Theatrical Responses to the Mahabharata.
K G Paulose
The eternal saga of Mahabharata( mba) is described in the Adiparva. It proclaims – Every age has its own mba and every mba has its own interpreter. Our search here is for the mba of our age.
Determinism and Free ‐ will
Many of you might have seen the Mba serial of B.R.Chopra on TV. Every episode in it starts with a rolling Wheel and many other wheels of different size on the screen. Wheel is the symbol of kala ‐ time. For us kala is chakra –cyclic. Never does kala takes a linear path. We do not, therefore, have
progression or regression. Extended further, we reach the solar system wherein every planet has its position motion and speed. There is no choice. Everything is predetermined. This is the universal rtam of life in which our role is pre destined.

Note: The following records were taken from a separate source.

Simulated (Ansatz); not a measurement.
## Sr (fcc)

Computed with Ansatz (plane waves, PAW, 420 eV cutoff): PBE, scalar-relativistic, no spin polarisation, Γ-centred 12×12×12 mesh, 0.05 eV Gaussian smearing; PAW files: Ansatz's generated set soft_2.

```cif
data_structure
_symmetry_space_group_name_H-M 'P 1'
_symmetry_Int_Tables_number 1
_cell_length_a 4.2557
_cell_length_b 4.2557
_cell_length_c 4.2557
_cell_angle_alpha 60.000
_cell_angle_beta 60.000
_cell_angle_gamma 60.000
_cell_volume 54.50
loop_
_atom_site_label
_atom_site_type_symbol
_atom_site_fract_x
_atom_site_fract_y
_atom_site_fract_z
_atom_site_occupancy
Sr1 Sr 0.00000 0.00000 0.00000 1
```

In spite of it each planet moves in the orbit in its own axis. Here it has a limited choice. Ekalavya had no option to exercise his free will, yet he survived and practiced to send arrows with the remaining four fingers. His successors of the tribe still do not use the thumb while shooting .This is what we call the survival instinct. Thump, in India, is a great symbol. The weavers in Bengal, in the 19th cen. when the colonial masters imposed laws against their traditional job cut their thumps in protest
Let us come to more recent times. Many of us were born as slaves in the British Empire. When we were children grandmothers encouraged us to read Ramayana and Puranas. But they did not permit us to read or hear Mahabharata. They feared that reading mba will bring in quarrel in the household. As there is a philosophy for reading there is also one for unreading. A king of ours put in jail his uncle suspecting his loyalty. He was the greatest of the Malayalam poet of that time. In all humility he composed thousand verses of apology seeking pardon and sent it to the king. The king read the first verse and let it out. The poet was enraged. In his anger he wrote hundred slokas praying the God of
Death to take away the life of the king. The interesting part of the story is the reason given by the king for not reading it. The first verse the king feared that if he continues to read he will pardon the poet much against his own will. This is the philosophy of unreading the text. What our grandmothers feared in mba?
The two primordial instincts inherent in man, crude and savage, are the greed for wealth and women. Had not Santanu run mad after the fisher girl the story have been otherwise same with the fisher man. His claim on the throne upset everything. The objects of human life were only two. Artha and Kama. Bharata allows only two rasas to dominate a play‐ vira and sringara. It was after a long time in the history of humanity that a regulatory mechanism to distinguish man from anima became necessary. So when Dushyanta became infatuated on the hermit girl his first doubt was whether she is fit to be married or not. It is here that the Dharma came in. It provides a value
system.
Acquire wealth, enjoy women; but be within this frame. Thus trivarga governed the life for long. It became difficult to enforce this moral code? Of course police and penal code are there. But a better way is to persuade so as to ensure their will full acc eptance. Like we tell our children go and study today tomorrow we will take you to the film .Remember, if only you get good marks. Thus came the concept of Svarga. The elders offered a temptation to enforce dharma. The chief attraction of svarga is that the apsaras will be all around us .Then all kinds of allurements, dishes, gardens flowers and what more. It is a kind of tourist destination once the purse is empty one has to check out. Humanity by this time had marched a long way. Other thoughts began to disturb the minds.Goutama found the escape in nirvana. Svarga pleases, nirvana freezes. By 9thcen. Santa became accepted as the chief motive of mba. Two centuries later Abhinava accepted santa as maharasa.
Those grandmas are no more. The value system in which they lived has also vanished. The children today are born to an entirely different set of values which give them multiple choices. No more, any of us teachers take Drona as a model; not because we have grown immensely good but Ekalavyas before us have the freedom to choose. They will either lock us in our room or file a suit in the Highcourt. This is the background of the Mba School encouraging us to read the epic. The distance from the grandmas to the scholars is not of decades but of values that govern the society. To put it in the language of agency the track for universal movement remains more or less pre destined. But that of
individuals have become more flexible. Individual fate is not as pre determined as it was in older generations. The system now provides a public space and a civil society for Ekalavya to move though he is conditioned by the universal ordinances.